The UK is becoming a database state resulting in intrusive surveillance by the Government through identity cards, according to London’s NO2ID, a campaigning organisation. NO2ID is gauging public support against the government’s national identity card scheme, a requirement established by the Identity Cards Act 2006.
“In this country, the government is going too far, trying to collect too much personal information, too fast,” said NO2ID member Nick Hay.
“We all have messy lives at some level and it’s not right to have it laid out in the open for everyone to see and judge.” According to Mr Hay, the ID card will serve as a universal personal identifier, which will be a single number that will link all information about that person.
The Identity Cards Act specifies fifty categories of information that the National Identity Register (NIR) can hold on each citizen, including fingerprints, digitised facial and iris scans, current and past UK and overseas places of residence, and work permit details. NO2ID Hammersmith and Fulham team leader Brian Mooney explained that the scheme does not just intrude citizens’ lives in the way that the Government does already, but it also enables authorities to search across and link databases holding sensitive information.
“There’s even talk about car tracking. That is totally out of line of what we’re used to in this country. Everything you want to be able to clone an identity will be in place through this new system,” Mr Mooney said.

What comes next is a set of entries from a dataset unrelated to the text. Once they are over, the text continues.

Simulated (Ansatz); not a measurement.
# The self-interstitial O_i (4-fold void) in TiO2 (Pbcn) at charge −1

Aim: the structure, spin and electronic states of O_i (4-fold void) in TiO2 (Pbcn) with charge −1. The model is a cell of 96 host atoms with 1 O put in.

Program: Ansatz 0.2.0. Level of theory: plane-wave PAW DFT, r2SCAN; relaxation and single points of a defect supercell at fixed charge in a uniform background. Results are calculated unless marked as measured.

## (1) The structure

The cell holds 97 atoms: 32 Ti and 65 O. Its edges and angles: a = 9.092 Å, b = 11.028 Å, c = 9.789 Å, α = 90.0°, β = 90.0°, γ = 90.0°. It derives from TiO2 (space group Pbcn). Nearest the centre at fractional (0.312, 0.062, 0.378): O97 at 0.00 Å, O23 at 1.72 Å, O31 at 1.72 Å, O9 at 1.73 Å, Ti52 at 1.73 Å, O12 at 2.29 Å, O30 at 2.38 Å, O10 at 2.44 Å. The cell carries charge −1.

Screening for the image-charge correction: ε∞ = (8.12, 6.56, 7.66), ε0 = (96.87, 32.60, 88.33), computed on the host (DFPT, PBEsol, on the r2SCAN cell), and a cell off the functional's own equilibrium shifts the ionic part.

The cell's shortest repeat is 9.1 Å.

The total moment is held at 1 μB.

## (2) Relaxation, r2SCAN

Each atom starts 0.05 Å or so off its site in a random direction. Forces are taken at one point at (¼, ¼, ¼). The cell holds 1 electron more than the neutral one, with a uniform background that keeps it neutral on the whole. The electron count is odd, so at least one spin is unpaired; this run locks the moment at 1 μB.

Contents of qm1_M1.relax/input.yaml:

According to NO2ID, the multi-billion pound scheme is the Government’s attempt to use computers to manage society by watching people, and will lead to officials poking into people’s private life more than ever before.
A serious concern is the unprecedented access that the private sector, like insurance companies, could get to all this personal information, also hindering job prospects and financial borrowings in the long run.
The Home Office declined to give any comment.
Their website, however, states that ‘Government agencies and private businesses will be able to check the information held on the national identity register, in order to help them establish the identity of their customers and staff.
For example, you may be asked to prove your identity when opening a bank account or registering with a doctor.’ Every registered individual will also be obligated to notify the Government of any change in their details.
A failure to do so could lead to a fine being imposed. NO2ID has eight groups of activists around London and several others around the country, who hold meetings every month to organise stalls in public arenas to promote their cause.
Their next stalls in London are to be held on 21 and 25 of June outside The Roundhouse on Chalk Farm Road in Camden at 6.30pm.